From girls on boys’ teams to Current situation, look how far KC soccer has come

Heather Ladish couldn’t help but marvel as work-travel took her past the soccer stadium rising next to the interstate.

And reminisce.

Marvel at the idea the structure — CPKC Stadium — is the continent’s first built specifically for a women’s professional team, her hometown Kansas City Current of the National Women’s Soccer League. The $117 million venue and vision of owners Angie and Chris Long and Brittany Mahomes debuts with Saturday’s NWSL season opener.

And reminisce over the role that she and other women played during a time when opportunities on the pitch were limited — and even required permission.

Those were the years when the girls had to play with the boys’ youth teams, because girls youth teams didn’t exist for them. The story was the same in most public high schools.

College programs and soccer scholarships largely weren’t an option for women’s soccer players in Kansas City in the 1970s and 1980s. Ladish, 56, who lives in Mission, Kansas, believes she was among the first, if not the first, from the area to earn a full ride to play major-college soccer (at Rutgers).

Now: An entire stadium, constructed for a women’s team.

“How cool is this?” Ladish said. “I couldn’t be more happy and proud that it’s happening in Kansas City.”

From women’s soccer pioneer to becoming a KC Current season-ticket holder, Ladish shakes her head when she contemplates how much the sport has grown here. She remembers kicking a ball with the boys in elementary school in the 1970s and wanting to play on a team of her own.

“That was the time of women’s lib,” Ladish said. “But there were no girls teams. I had to play with the boys.”

Ladish’s family found a boys team, and she fell in love with the sport. Sometimes the sport didn’t love her back. Once, her dad brawled with an opposing youth team’s father/coach after hearing him tell an official to “get that little bitch off the field” because Ladish was playing hard.

“You needed to be better than the boys, and you needed to be tough,” she recalled.
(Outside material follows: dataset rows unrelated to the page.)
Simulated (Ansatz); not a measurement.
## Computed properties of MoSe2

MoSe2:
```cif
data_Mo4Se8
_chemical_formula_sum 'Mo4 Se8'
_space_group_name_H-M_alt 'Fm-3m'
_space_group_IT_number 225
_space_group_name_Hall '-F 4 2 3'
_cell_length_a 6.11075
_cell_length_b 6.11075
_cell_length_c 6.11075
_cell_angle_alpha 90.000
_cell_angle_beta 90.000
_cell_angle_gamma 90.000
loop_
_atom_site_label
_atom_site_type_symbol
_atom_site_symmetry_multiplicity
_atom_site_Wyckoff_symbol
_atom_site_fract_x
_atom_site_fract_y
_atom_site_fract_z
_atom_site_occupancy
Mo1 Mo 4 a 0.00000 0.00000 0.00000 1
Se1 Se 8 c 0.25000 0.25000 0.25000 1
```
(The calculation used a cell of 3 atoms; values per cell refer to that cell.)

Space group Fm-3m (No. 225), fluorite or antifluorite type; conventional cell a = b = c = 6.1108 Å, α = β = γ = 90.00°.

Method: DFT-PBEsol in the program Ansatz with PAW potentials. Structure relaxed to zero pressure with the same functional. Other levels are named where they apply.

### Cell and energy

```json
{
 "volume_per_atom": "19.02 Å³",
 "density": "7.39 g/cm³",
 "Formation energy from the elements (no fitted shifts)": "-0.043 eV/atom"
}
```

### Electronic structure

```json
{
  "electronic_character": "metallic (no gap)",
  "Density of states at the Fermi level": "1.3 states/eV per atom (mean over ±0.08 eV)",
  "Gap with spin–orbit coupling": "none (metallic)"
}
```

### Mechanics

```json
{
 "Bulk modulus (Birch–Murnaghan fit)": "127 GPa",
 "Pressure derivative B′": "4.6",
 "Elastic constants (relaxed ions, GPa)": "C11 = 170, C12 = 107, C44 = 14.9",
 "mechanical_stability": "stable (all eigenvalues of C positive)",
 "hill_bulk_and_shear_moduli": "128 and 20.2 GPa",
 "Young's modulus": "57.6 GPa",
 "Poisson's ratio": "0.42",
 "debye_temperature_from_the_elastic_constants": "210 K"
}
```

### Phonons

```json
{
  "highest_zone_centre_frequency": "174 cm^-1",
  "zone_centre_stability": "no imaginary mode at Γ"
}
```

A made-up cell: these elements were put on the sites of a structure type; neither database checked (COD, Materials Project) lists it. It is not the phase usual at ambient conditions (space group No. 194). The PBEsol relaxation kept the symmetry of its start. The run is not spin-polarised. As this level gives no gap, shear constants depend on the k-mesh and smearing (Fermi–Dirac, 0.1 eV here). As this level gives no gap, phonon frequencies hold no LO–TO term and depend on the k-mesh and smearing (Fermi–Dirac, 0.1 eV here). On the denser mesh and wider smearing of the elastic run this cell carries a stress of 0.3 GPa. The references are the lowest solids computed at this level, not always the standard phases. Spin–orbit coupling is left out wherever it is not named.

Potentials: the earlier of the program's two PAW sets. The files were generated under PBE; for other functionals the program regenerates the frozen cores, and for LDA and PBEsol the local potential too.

The boys she played with and against as kids encouraged Ladish to try out at Shawnee Mission East, and she made the team. But the coach made no locker room accommodations for her. “He told me, ‘There’s the bathroom, figure it out,’” Ladish said.

The moms were more supportive.

“The moms on the other teams cheered for me,” Ladish said. “They thought it was great. Not to toot my own horn, but I was good. I was the main player on the team and the moms loved it. Sometimes it made their boys upset.”

Men’s soccer long had a presence in Kansas City. The Spurs of the North American Soccer League played three seasons here starting in 1968 and won a league championship. One of those players, Janos Hanek, had two daughters who became the first girls to play on the boys team at Shawnee Mission North.

Chiefs founder Lamar Hunt promoted soccer, too. He was the original owner of Sporting Kansas City, a charter member of Major League Soccer and winner of two MLS championships. Hunt is enshrined in the National Soccer Hall of Fame.

And the Kansas City Comets became a popular indoor team, drawing large crowds to Kemper Arena in the 1980s.

Women and girls? They were playing catch-up nationally, and especially in Kansas City. The NCAA first sponsored a women’s soccer championship in 1982. Kansas didn’t introduce the sport until 1996, Missouri a year after that.

Women’s soccer at William Jewell was in its infancy when Chris Cissell was hired as coach in 1999. He found recruiting to be a challenge.

“There weren’t a lot of options for girls then,” said Cissell, now the coach the Grand Canyon University women’s team in Arizona. “And there weren’t a lot of teams. Programs were just starting around Kansas City, and at some of them coaching wasn’t a full-time position ... more like a side job.”

A 1978 story in The Kansas City Times quoted Robyn Ford, who helped organize a four-team recreational league for women that played at Swope Park: “Kansas City is behind (the rest of the country) as far as growth is concerned ... We need players, teams, coaches, sponsors, everything.”

Girls soccer programs were started at Olathe North, Olathe South, Blue Valley, Blue Valley North and Bishop Miege in 1987, and the Shawnee Mission schools soon followed. Until the mid-1980s, girls’ soccer was the domain of private schools. The Star’s 1985 All-Metro team forwards played at St. Teresa’s and Pembroke Hill.

UMKC debuted women’s soccer in 2009, when the university opened Durwood Soccer Stadium on campus. (The men’s team started in 1987.) That became one of the homes of FC Kansas City, a founding member of the NWSL. The NWSL is the third iteration of a U.S. women’s pro league, the first of which launched after the 1999 World Cup.

Vlatko Andonovski coached FC Kansas City to two NWSL championships and eventually become the U.S. Women’s National Team’s coach. He’s back in KC as the Current’s new coach, and even in the early 2000s, Kansas City struck Andonovski as a region that followed — instead of playing a leading role — when it came to women’s soccer.

“We were doing things, but we were always following trends,” Andonovki said. “We wanted to see what people in Chicago were doing. Or in St. Louis ... New York, California or Texas. There was always someone we wanted to be, or someone we wanted to follow.”

“And now we don’t have to follow. We’re at the point where people have to follow us.”

Last weekend, Ladish took a tour of CPKC Stadium and saw where she’ll sit for Current games. And on Saturday afternoon, she’ll be cheering on the Current at the historic season opener.

That evening, Sporting KC will play its first home match of the season at Children’s Mercy Park, where the Current played home games the past two years while CPKC Stadium was being built.

A women’s game in one pro soccer stadium, a men’s game in the other. In Kansas City, no less.

Playing to a draw never seemed more appropriate.